Google parent Alphabet Inc. is getting into the ride-sharing business pioneered by Uber Technologies Inc. and Lyft Inc.
The Internet search giant is testing out a new app that helps people find carpools using Alphabet’s Waze navigation app,
The Wall Street Journal reports. The program will first be tested in the San Francisco area.
“Riders will pay drivers 54 cents a mile, and Alphabet won’t take a cut during the pilot,” the newspaper reports. “The program signals Alphabet is likely to use Waze as a way into the increasingly popular world of ride sharing, pitting it more directly against Uber, the world’s most valuable private venture-capital-backed company, which dominates ride sharing in the U.S.”
The relationship between Uber and Google is increasingly fraught as Uber develops its own mapping and driverless-car technology that would compete with Google.
The companies used to have a cozier relationship, as Google Ventures invested $250 million in Uber in 2013 and allowed people to book rides with the Google Maps app.
Alphabet last year started testing its carpooling app, Waze Rider, in Tel Aviv.
“Thousands of people now use the app across Israel, where Alphabet takes a 15% commission on each ride,” according to the WSJ. “In the fall, Google employees began testing the app and their use will expand under the new pilot.”
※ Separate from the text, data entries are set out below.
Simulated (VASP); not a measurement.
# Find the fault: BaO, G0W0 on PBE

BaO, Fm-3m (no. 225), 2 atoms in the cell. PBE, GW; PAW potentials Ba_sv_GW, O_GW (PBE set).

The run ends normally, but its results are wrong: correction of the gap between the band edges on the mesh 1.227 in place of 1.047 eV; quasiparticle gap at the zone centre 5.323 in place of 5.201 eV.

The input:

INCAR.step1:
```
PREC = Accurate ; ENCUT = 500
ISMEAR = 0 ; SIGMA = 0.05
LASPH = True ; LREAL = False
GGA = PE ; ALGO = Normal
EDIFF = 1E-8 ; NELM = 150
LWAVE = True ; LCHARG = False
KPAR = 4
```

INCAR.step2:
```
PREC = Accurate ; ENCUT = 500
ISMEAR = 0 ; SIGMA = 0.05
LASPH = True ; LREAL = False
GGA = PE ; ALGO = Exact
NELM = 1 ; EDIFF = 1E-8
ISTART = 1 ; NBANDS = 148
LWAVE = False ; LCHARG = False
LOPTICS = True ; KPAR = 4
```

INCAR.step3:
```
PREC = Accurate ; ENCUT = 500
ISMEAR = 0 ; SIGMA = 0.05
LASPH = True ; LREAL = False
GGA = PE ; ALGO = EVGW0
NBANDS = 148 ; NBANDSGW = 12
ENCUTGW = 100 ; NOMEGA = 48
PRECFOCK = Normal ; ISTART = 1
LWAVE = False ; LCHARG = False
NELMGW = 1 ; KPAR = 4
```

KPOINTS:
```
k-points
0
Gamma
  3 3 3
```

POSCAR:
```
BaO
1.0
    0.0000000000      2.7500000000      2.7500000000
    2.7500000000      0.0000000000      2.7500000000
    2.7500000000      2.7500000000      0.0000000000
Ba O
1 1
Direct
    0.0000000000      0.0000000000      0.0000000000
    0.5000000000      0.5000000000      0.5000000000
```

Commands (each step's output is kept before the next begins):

Apple Inc. last week invested $1 billion in Didi, a Chinese ride-hailing startup that competes with Uber, which is trying to expand in the communist country.
The iPhone maker also is helping Didi develop a ride-sharing platform of more than 11 million rides a day and serves about 300 million users across China, Didi said in a statement.
The Apple investment puts Didi’s funding at about $3 billion, giving the company a value of about $26 billion,
according to unnamed sources cited by Bloomberg News.